DP0.2 Introduction#

Owners: PatriciaLarsen @plarsen
Last Verifed to Run: 2024-06-04 (by @plarsen)

DP0.2 is a Rubin Observatory LSST data preview, based on images from the DC2 data challenge by LSST-DESC (https://arxiv.org/abs/2010.05926). This was processed using version 23 of the LSST Science Pipelines on the wide-fast-deep (WFD) field with a baseline cadence. You can find a huge amount of information on the DP0.2 data here

For the contexts of these tutorials we’re showing how to use the DP0.2 data available on NERSC. This is for the most part catalog-level data stored in flat files, most often in parquet format. If you would like to use the full set of DP0.2 data available, you can do so by becoming a DP0.2 delegate and accessing the data on the RSP. Delegate applications are currently open to all data rights holders, and you can follow the instructions here.

import matplotlib.pyplot as plt
%matplotlib inline

The Simulation (DC2)#

DC2#

DC2 is an ambitious data challenge going all the way from N-body simulations to LSST-like images, followed by mock observations. These include a number of complex effects including stellar contamination, galactic reddening, varying observing conditions, survey strategy and instrumental and detector artifacts. The extragalactic catalog is described in https://arxiv.org/abs/1907.06530, with the validation framework in https://arxiv.org/abs/2110.03769, and the image simulation campaign in https://arxiv.org/abs/2010.05926. The processing was run using version 19.0.0 of the LSST Science Pipelines. The data can be found at NERSC, with a data product overview found here and many tutorials showing how to access and inspect this data at http://lsstdesc.org/DC2-analysis/.

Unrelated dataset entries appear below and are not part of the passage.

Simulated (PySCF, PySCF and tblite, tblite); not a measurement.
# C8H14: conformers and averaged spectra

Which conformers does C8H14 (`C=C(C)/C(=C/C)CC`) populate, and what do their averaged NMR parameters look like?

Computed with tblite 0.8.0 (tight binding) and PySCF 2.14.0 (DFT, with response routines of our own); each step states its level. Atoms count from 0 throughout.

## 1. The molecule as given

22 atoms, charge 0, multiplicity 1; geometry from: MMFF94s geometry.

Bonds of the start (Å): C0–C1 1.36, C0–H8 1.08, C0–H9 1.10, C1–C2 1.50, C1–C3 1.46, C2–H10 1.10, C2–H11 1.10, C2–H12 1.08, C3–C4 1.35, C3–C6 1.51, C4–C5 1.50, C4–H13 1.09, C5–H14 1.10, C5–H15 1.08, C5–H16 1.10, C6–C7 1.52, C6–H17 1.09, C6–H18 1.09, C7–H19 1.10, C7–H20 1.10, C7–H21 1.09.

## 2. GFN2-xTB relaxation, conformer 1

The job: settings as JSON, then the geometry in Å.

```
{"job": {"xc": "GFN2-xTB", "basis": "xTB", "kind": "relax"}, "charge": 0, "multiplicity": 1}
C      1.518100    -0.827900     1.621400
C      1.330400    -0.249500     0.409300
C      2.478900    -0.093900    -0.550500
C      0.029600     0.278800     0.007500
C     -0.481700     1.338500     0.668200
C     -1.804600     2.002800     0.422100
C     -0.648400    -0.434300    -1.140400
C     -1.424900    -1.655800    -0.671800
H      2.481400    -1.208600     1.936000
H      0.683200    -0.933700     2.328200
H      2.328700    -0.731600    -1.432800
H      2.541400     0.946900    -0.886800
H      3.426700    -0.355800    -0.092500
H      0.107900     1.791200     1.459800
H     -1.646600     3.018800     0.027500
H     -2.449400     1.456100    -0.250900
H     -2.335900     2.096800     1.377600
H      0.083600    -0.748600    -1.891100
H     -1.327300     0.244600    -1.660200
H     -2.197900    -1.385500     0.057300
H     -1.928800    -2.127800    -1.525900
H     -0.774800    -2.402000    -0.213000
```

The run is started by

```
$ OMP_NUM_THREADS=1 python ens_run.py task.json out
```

LSST Dark Energy Science Collaboration et al. 2021

DP0.2#

By contrast DP0.2 is a reprocessing of these images with version 23.0.0 of the LSST Science Pipelines, run by the Rubin Observatory. For comparison purposes and as an example data preview we have copied over the object catalogs to NERSC, and I will walk you through how to access this data in the following tutorials.

The processing pipeline#

The LSST Science Pipelines have 4 main steps (see Bosch 2018, 2019 for full details - there are also nice visualizations in the data products definition document at https://lse-163.lsst.io/)

  • Single frame processing

    • This includes tasks like ISR (instrument signature removal), background subtraction, PSF (point spread function) modeling, cosmic ray detection and interpolation, and source detection, deblending and measurement

  • Calibration

    • Here the measurements are compared to reference catalogs to determine photometric and astrometric calibrations, this generates the “calexps” or calibrated exposures

  • Image coaddition

    • Single visit images are sampled on a fixed grid of pixels within “patches” (where patches are contained within “tracts”), and a weighted mean of the visits is used to create a coadd of all the visits.

  • Coadd processing

    • This involves source detection in each photometric band, merging across bands, deblending merged detections, measuring object properties, identifying a “reference” band and combining object catalogs from the different bands, and performing forced photometry measurements in each band using reference band positions and shapes.

Treated separately, there is a final step of performing metadetection on the images to create shear catalogs. This was not performed on DP0.2 so I’ll leave that discussion to future catalogs. Although the steps are much the same, there are significant differences between versions 19 and 23 of the pipelines. The most notable of these is a different deblender algorithm.

Differences#

  • As stated in rubin-dp0/tutorial-notebooks the method of determining PSFs from the images will differ between DP0.2 and future releases: “The LSST Science Pipelines have partially transitioned to using the PIFF (PSF in the Full-Field of View) code for PSF modeling in the full field of view. However, the DP0.2 PSF models were generated using the Point Spread Function Extractor, PSFEx, software.”

*note to self add more about the differences

The data products#

The full set of data products in the data release is listed in the data products definition document: https://lse-163.lsst.io/, alongside the schema which can also be found at https://dm.lsst.org/sdm_schemas/browser/dp02.html.

The data that has been transferred to nersc is the

  • Object catalog

    • This is the object catalog of sources measured on the coadds

  • MatchesTruth catalog

    • This provides a match between the objects and the DC2 truth catalog, for validation purposes

These are available at this location …

Use of DP0.2#

DP0.2 was primarily used to test and validate the pipelines, and to serve as a first estimate of what the data will look like. Here we are using it as a trial for guidance from the SRV group on how to access the data, apply recommended cuts, use existing validation tools, and track known issues.

We are still some time away from receiving data releases, and so this is subject to change, but you can expect that testing pipelines on DP0.2 will be a good test for data readiness.